Log Structured Merge Tree
LSM trees are persisted to disk using a Sorted Strings Table (SSTable) format. It is a format for storing key-value pairs in which the keys are in sorted order.
The main reason why LSM provides high write throughput is that every write request is actually performed only “in-memory” in contrast to traditional B-Tree based implementation where the updates are done to disk which can trigger an update to an index making it very expensive.
# Writing Data
An SSTable will consist of multiple sorted files called segments. These segments are immutable once they are written to disk.

The data writes get stored in a Red Black Tree until the tree reaches a predefined size (memtable). Once the Red Black Tree has enough entries, it is flushed to disk as a segment on disk in sorted order. This allows us to write the segment file as a single sequential write even though the inserts may occur in any order.

# Reading Data
First check the in memory data structure, then search the sorted tables on disk.

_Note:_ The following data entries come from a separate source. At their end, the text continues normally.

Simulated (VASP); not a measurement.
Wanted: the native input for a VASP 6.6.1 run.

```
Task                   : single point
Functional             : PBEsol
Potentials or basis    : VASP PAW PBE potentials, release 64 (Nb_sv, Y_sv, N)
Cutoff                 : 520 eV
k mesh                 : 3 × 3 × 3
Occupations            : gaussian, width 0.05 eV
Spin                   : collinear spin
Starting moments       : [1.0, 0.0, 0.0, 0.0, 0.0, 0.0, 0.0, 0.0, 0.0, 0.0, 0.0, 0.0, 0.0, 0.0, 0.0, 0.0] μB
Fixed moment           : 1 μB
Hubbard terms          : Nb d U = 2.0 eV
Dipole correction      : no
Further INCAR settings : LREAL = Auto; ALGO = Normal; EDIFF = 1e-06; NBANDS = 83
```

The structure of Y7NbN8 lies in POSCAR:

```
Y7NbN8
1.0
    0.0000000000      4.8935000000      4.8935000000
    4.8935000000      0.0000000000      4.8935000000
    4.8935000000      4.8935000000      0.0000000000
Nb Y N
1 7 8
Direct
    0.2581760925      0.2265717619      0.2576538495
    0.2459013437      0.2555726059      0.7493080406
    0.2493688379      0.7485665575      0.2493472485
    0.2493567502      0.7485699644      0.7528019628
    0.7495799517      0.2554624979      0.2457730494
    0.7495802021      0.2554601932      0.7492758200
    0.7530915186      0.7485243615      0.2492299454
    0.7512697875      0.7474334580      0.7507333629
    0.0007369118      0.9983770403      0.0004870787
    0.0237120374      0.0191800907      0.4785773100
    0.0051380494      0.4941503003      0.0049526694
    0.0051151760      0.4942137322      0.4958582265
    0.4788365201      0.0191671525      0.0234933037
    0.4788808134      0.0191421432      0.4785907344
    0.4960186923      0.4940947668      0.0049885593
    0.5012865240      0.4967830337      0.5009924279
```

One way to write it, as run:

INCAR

We can use sparse index and Bloom Filter to optimize read performance on disk.
# Sparse Index
A sparse index is an index that does not include all documents in a collection, but only a subset of them. This can be useful when there are many documents in a collection, but only a small subset of them are frequently accessed or queried
But what if the key is not present, in this case we can use a Bloom Filter to tell if a value is missing from our data.
# Compacting Data
Compaction is the process of merging multiple sorted tables into a new, larger sorted table. Once the compaction process has written a new segment for the input segments, the old segment files are deleted.
# Deleting Data
In an LSM tree, data is not deleted in place from the log, as doing so would require random I/Os and add overhead to the system.
Deletes actually follow the exact same path as writing data. Whenever a delete request is received, a unique marker called a tombstone is written for that key. Eventually, tombstones will get compacted away so that the value no longer exists on disk.